ACKNOWLEDGMENTS

I could not have written this book without the expertise and generosity of many people. Speaking with scientists who study water in the oceans, water vapor in the atmosphere, and ice in glaciers and ice sheets has been one of the principal pleasures of writing it. I am happy for the opportunity to thank these generous people here. David Marshall enthusiastically shared his knowledge and loaned me several all-important but hard-to-find volumes from Stommel’s Collected Works. Carl Wunsch read and commented on several chapters, sharing his historical sensitivity and mastery of the field. During a 2017 visit to Woods Hole Oceanographic Institution, Rui Xin Huang shared his memories of Henry Stommel and made sure I understood something of the special culture of the place, including the GFD seminar. At Woods Hole, Joe Pedlosky and John Marshall also spent time talking with me about both the history and current state of physical oceanography. Back in the UK, Giles Harrison welcomed me to Reading, shared his work on atmospheric physics, and inducted me into the joyful practice of balloon launchings.

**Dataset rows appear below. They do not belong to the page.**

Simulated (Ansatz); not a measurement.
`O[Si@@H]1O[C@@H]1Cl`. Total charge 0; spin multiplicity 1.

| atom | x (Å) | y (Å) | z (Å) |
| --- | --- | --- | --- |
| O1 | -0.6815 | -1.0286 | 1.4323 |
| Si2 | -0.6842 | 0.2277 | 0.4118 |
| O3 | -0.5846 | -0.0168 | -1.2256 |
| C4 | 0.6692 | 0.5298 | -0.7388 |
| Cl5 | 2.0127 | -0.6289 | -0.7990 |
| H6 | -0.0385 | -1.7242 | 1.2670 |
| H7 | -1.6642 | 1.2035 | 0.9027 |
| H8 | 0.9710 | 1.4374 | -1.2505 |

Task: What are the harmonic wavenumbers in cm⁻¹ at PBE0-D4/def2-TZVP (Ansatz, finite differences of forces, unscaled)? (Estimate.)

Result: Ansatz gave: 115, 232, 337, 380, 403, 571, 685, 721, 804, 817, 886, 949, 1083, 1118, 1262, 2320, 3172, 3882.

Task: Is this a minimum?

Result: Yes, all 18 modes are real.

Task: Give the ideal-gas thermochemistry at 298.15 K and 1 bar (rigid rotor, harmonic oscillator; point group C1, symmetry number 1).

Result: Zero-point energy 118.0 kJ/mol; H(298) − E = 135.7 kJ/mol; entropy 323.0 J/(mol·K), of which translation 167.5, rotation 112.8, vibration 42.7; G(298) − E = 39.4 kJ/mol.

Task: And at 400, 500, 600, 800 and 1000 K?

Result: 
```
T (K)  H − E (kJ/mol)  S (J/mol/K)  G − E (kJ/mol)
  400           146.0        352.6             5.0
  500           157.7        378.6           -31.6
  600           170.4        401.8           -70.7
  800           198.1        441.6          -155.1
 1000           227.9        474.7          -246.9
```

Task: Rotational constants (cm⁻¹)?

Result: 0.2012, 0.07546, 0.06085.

I am grateful to the following people for reading and commenting on draft chapters: George Adamson, Matthias Heymann, Mike Hulme, Peggy LeMone, David Marshall, Richard Staley, Spencer Weart, Ed Zipser, and the participants of the following seminars: “Towards a History of Paleoclimatology: Changing Roles and Shifting Scales in Climate Sciences,” a workshop held at the Centre for Environmental Humanities at the University of Hamburg, September 6–7, 2017; “Estimated Truths: Water, Science and Politics of Approximation,” held at the Max Planck Institute for the History of Science, August 16–17, 2017; and a summer school on “History of Physics: Scientific Instruments and Environmental Physics” convened by the St. Cross Centre for the History and Philosophy of Physics Centre at Brasenose College, Oxford, August 20–24, 2018. I also benefited from conversations and emails with Karen Aplin, Wallace Broecker, Harry Bryden, Ian Hewitt, Jim Ledwell, Martin Mahony, Dennis Moore, Walter Munk, Chris Rapley, Emily Shuckburgh, John Tennyson, Chris Wilson, and two anonymous reviewers for the University of Chicago Press. All remaining errors are mine alone. In addition, I want to thank Dave Sherman at the Data Library and Archives of the Woods Hole Oceanographic Institution; Diana Carey at the Schlesinger Library, Radcliffe Institute; Karen Moran at the Library of the Royal Observatory Edinburgh; and the staff at the Institute Archives and Special Collections, MIT, the Royal Society in London, and the Bodleian Library in Oxford.

I am grateful to have Peter Tallack of the Science Factory as my agent, and have benefited from two superb editors: Karen Merikangas Darling, at the University of Chicago Press, and Philip Gwyn Jones, at Scribe UK. This book is much the better for their thoughtful and enthusiastic engagement. It is also better thanks to the support of a 2015–2016 Public Scholar grant from the National Endowment for the Humanities.

Friends who have helped keep me afloat include Hayley MacGregor, Sylvie Zannier-Betts, Signe Gosmann, Liz Woolley, Laura Stark, Patrick Tripp, and Susie Reiss. Thanks to all. Now we can finally talk about something else.

My parents, Paul and Cecie Dry, and my sister, Katie Dry, have always supported me, and this book is no exception. I am grateful for their unconditional love and patience with a project that overflowed all of the deadlines I set for it.

At home, I am lucky to have two special people: Jacob, who buoys me like no other, and Rob, who always believes in me.